I like my chickens like I like my men: large, cheerful, and most importantly, ginger.

 

Yeah, you guessed it. A poultry attempt at changing the subject, because spiders are SO last season. The Autumn-Winter season is almost upon us, and according to those that know, it’s going to be all about chickens. And cobalt blue, apparently.

Which I’m happy with, because I LOVE cobalt blue.

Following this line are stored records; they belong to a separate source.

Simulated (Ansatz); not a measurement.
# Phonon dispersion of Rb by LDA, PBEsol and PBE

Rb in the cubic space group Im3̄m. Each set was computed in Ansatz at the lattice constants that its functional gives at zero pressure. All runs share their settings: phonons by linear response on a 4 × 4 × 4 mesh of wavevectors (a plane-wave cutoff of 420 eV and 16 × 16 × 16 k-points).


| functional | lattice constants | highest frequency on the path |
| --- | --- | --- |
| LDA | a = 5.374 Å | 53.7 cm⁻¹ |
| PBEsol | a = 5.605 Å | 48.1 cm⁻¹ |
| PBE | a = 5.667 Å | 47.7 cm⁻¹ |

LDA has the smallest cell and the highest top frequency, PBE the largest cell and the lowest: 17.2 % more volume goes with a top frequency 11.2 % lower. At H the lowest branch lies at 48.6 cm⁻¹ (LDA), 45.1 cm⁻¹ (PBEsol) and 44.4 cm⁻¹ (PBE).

I do NOT, however, love white chickens.

 

angry birds

 

There! I said it! I can’t be doing with white chickens. I wouldn’t say it outside where they might hear me, but I can confidently put it in print, because I’m pretty sure that white chickens are not big readers. Not that they’d really give a damn anyway –  most chickens are naturally curious, which is appealing and kind of funny, but to a white chicken the world is apparently divided into two categories: Sweetcorn and Not Sweetcorn. And if you’re Not Sweetcorn, then to white chicken you are NOTHING.

 

In the past we’ve always had Warrens, and I like those a lot. They’re the chicken equivalent of having a silver car: sure, there’s a lot of them around, but by heck they’re great for not showing the dirt.

Owning white chickens is like, well, owning a white car: Exciting to start with, when they look all bright and snazzy. The kind of chickens Jamie Oliver would have running around him if he was advertising Persil. But then you realise the upkeep required to keep them looking anything like that for longer than a week or so.

To be fair, that’s where the similarity to white cars ends. They are much slower. And you can’t jet-wash them either. In fact, they hate it – and the neighbours hate it too, especially when a rogue jet of water propells an angry chicken over their garden fence and slap bang onto their lap while they are sunbathing. (Yes… I’m yolking, of course! Our neighbours are pretty cool about that kind of thing, and this summer has been rubbish for sunbathing anyway.)

There’s always something. One white chicken has been plucking the other white chicken’s eyebrows while it was asleep. The other white chicken retaliates by pecking a hole in the other white chicken’s shoulders. Both white chickens mysteriously have bald bottoms. The dust bath they have been playing in all summer suddenly turns into a mud bath but they don’t notice until too late, then both brown chickens look a right sorry state.

 

Today, I’ve been disinfecting the henhouse, coating the inside in mite spray and puffing diatomaceous earth on anything and anywhere that the back of the packet suggested (which is pretty much the world and his wife and their cow and the kitchen sink by the looks of it. It apparently is good for EVERYTHING. In fact I’m surprised I was able to just buy it online and not have to wait for some guy to come around in a covered wagon, with a horse and a sharp suit and a mute assistant in a big hat, with the whole town gathering around to buy this miracle cure by the crateload.).

Yep. Scrubbing, spraying, disinfecting…and, all this in a black knitted mini-dress which I accidentally put on this morning! Like I somehow rolled out of bed and thought I lived in the city centre and was off to the pub;  like I completely forgot that today’s plans largely involved taking the kids to the skatepark and cleaning out the chickens.

All this, in the hope that ‘looking a bit rubbish’ is something I can cure, and not just an integral part of being a free-range white chicken in a damp country.

 

So, to be honest, it is small wonder that I like my chickens like I like my men:

Large, cheerful, ginger and…

 

ok, most importantly…

 

Easy to catch.

 

“So. Let’s get this straight. You’re NOT Sweetcorn? you haven’t BROUGHT Sweetcorn? So, why exactly are you still here? Go on, cluck off.”

 
 
 
One Comment leave one →
  1. September 26, 2012 3:41 am

    Ahhhh. I love a good chicken, but I’d probably love them less if I had to actually look after them. The image of an angry chicken getting blasted into the neighbour’s yard by a jet stream is just too good.